Mugabe Begins Another Term
President Robert Mugabe was sworn in for another six-year term Sunday and urged fellow Zimbabweans — and his African neighbors — to join his fight against Western imperialism.
Mugabe, 78, took the oath of office at the colonial State House mansion after being declared the winner of elections that many observers said were deeply flawed. A 21-gun salute sounded and four MiG fighter jets thundered overhead.
Mugabe won the March 9-11 election against challenger Morgan Tsvangirai, leader of the opposition Movement for Democratic Change, who posed the most significant threat to Mugabe's 22 years of autocratic rule.
The government and Mugabe's ruling party have been widely accused of rigging votes, orchestrating state-backed political violence and abusing the nation's laws and constitution.
But Mugabe said Britain, Zimbabwe's former colonial power, and its "white allies" in the West were critical of the poll because Tsvangirai, their favored candidate, lost.
"But it is our people who decide, who must say so, not you, sirs, and not one person in 10 Downing Street," the official residence of British Prime Minister Tony Blair, Mugabe said.
"That ugly head of racism we thought we had smashed, we have left it alive, it has risen again. A blow to the head and not the body of the monster is what we need," he said.
"Thanks to the people of Zimbabwe for loudly saying: Never again shall Zimbabwe be a colony. I thank them for their resolute anti-imperialist stand."
Mugabe led the nation to independence from Britain in 1980 and faced little dissent until recent years, when the nation's economy collapsed and political violence erupted.
Mugabe won the presidential vote with a disputed 56 percent of votes cast to Tsvangirai's 42 percent.
The 54-nation Commonwealth of Britain and its former colonies, which includes 19 African countries, were among international observers who condemned the elections for not adequately allowing for a free expression of will by the electors.

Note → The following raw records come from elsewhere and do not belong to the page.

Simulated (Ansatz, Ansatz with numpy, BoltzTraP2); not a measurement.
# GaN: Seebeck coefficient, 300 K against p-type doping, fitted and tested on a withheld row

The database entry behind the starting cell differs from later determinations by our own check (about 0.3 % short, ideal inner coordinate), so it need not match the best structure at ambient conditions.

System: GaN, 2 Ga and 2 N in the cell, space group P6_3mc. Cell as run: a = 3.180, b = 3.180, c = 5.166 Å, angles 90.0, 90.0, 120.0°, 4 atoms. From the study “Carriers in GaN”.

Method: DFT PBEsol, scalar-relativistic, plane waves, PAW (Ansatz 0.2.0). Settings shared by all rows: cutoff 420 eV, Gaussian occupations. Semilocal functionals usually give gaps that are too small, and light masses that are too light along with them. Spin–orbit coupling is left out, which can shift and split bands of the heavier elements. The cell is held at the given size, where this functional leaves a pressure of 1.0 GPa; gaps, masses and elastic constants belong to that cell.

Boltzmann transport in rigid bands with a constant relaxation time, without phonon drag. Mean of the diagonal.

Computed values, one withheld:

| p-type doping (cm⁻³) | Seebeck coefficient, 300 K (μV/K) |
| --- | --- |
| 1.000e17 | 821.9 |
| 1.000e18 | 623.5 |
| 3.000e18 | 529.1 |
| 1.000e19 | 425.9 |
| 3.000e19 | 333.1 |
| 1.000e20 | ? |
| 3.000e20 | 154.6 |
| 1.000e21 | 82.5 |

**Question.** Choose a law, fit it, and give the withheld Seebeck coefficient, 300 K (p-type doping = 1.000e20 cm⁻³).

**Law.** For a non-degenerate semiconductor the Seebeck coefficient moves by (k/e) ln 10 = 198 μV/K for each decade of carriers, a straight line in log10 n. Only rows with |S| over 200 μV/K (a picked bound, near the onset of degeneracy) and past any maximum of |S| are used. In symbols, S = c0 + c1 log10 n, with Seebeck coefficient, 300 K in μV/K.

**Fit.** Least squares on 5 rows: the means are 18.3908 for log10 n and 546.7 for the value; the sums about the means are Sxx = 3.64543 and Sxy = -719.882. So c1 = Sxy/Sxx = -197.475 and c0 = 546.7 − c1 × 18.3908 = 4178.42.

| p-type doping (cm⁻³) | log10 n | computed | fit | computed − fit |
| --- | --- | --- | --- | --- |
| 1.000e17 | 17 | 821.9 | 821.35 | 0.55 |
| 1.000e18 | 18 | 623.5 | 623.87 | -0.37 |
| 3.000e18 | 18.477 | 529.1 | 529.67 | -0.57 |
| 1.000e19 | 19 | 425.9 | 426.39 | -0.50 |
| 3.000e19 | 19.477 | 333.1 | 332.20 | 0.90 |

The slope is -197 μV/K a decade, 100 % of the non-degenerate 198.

Mugabe banned British observers from the Commonwealth election mission.
Secretary of State Colin Powell said the election was marked by "numerous, profound irregularities" and that the outcome thwarted the will of the people.
But many African leaders supported Mugabe's election victory in what was seen as an effort to maintain regional stability and protect their own regimes.
Turning to regional leaders from Botswana, Congo, Malawi, Mozambique, Namibia, Tanzania, South Africa and Zambia, Mugabe said his nation needed their continued support to fight what he called hostile international attention and "Mugabe-bashing" caused by his seizures of white-owned farms.
"When they aim at Zimbabwe it is not Zimbabwe alone. They have other countries in mind," he said.
Sanctions being considered to protest the election by the European Union and the United States were "contrived against us and shortages will affect everybody."
The U.S. and EU ambassadors in Zimbabwe were not invited to the inauguration and the opposition's 57 lawmakers stayed away.
South African deputy president Jacob Zuma represented South African President Thabo Mbeki.
Mbeki and Nigerian President Olusegun Obasanjo are scheduled to visit Harare on Monday.
The two, along with Australian Prime Minister John Howard, are members of a Commonwealth panel that will assess the election and recommend possible group action against Zimbabwe.
The panel is scheduled to meet in London on Tuesday.
Industrialized Commonwealth nations have called for Zimbabwe's expulsion for abusing the group's charter on democratic rights.